API Reference

pylangacq.read_chat(path: str | os.PathLike[str], *, filter_files: str | Sequence[str] | None = None, filter_participants: str | Sequence[str] | None = None, cls: type[CHAT] = <class 'builtins.CHAT'>, strict: bool = True) CHAT

Read CHAT data.

Parameters:
  • path – Path to a .zip file, a local directory containing .cha files, a single .cha file, a git repository URL (ending in .git), or an HTTP/HTTPS URL.

  • filter_files – Filename(s) to keep. Regular expression matching is supported. If None, all files are included.

  • filter_participants – Participant code(s) to keep. Regular expression matching is supported. If None, all participants are included.

  • cls – The class used to create the reader. Must be CHAT or a subclass of it.

  • strict – If True, enforce strict parsing of the CHAT data.

Returns:

A CHAT instance filtered by the specified files and participants.

Raises:
  • TypeError – If cls is not CHAT or a subclass of it.

  • ValueError – If path does not point to a recognized source.

class pylangacq.Age

Age in the CHAT format: years;months.days.

years: int

Number of years.

months: int | None

Number of months.

days: int | None

Number of days.

in_months() float

Return the age in total months as a float.

class pylangacq.CHAT

CHAT data reader for CHILDES/TalkBank transcripts.
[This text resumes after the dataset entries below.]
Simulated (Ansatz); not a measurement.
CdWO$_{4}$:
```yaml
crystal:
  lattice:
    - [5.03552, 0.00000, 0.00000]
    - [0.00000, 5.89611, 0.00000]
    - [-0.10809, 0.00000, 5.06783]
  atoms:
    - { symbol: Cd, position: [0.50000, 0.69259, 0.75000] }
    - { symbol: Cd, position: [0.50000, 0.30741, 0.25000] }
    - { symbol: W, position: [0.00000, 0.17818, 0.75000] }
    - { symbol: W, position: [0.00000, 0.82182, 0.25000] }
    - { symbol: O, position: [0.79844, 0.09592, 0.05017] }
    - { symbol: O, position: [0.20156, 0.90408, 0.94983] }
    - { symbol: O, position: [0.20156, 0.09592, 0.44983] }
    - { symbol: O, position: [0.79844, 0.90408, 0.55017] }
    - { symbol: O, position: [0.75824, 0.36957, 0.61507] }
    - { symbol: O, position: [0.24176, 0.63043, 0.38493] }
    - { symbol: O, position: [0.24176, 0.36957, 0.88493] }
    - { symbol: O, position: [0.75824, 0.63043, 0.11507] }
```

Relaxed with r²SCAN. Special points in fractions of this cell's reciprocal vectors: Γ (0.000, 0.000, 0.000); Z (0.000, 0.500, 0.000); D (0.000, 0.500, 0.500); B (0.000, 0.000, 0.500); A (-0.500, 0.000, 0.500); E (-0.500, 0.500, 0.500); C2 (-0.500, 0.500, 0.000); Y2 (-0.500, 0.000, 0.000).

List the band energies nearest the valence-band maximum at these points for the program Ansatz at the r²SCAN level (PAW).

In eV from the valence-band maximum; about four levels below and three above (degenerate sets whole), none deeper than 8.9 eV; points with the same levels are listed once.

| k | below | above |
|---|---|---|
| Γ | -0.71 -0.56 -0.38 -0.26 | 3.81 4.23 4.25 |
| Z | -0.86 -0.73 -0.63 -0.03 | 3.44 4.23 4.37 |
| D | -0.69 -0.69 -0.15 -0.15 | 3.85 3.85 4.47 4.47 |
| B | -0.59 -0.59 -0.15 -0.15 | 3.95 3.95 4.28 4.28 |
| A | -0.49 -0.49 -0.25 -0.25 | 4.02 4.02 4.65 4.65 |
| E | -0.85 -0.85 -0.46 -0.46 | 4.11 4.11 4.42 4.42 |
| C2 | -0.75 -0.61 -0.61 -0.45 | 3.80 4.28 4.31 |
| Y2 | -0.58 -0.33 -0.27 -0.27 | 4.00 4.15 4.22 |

This class parses CHAT transcription files and provides access to utterances, tokens, words, and annotations.

ages() list[Age | None]

Return the age of the target child (CHI) in each file.

Returns:

One Age per file, or None if the file has no CHI or the CHI has no age.

append() None

Append data from another CHAT reader.

Parameters:

other – A CHAT reader whose data to append.

append_left() None

Left-append data from another CHAT reader.

Parameters:

other – A CHAT reader whose data to prepend.

clear() None

Remove all data from this reader.

extend() None

Extend data from multiple CHAT readers.

Parameters:

others – CHAT readers whose data to append.

extend_left() None

Left-extend data from multiple CHAT readers.

Parameters:

others – CHAT readers whose data to prepend.

file_paths

Return the list of file paths.

Returns:

File paths or identifiers.

filter(*, files: str | Sequence[str] | None = None, participants: str | Sequence[str] | None = None) CHAT

Return a new CHAT filtered by file path and/or participant regex.

Parameters:
  • files – Regex pattern(s) to include only matching file paths. Accepts a single string or a sequence of strings. Multiple patterns are OR’d.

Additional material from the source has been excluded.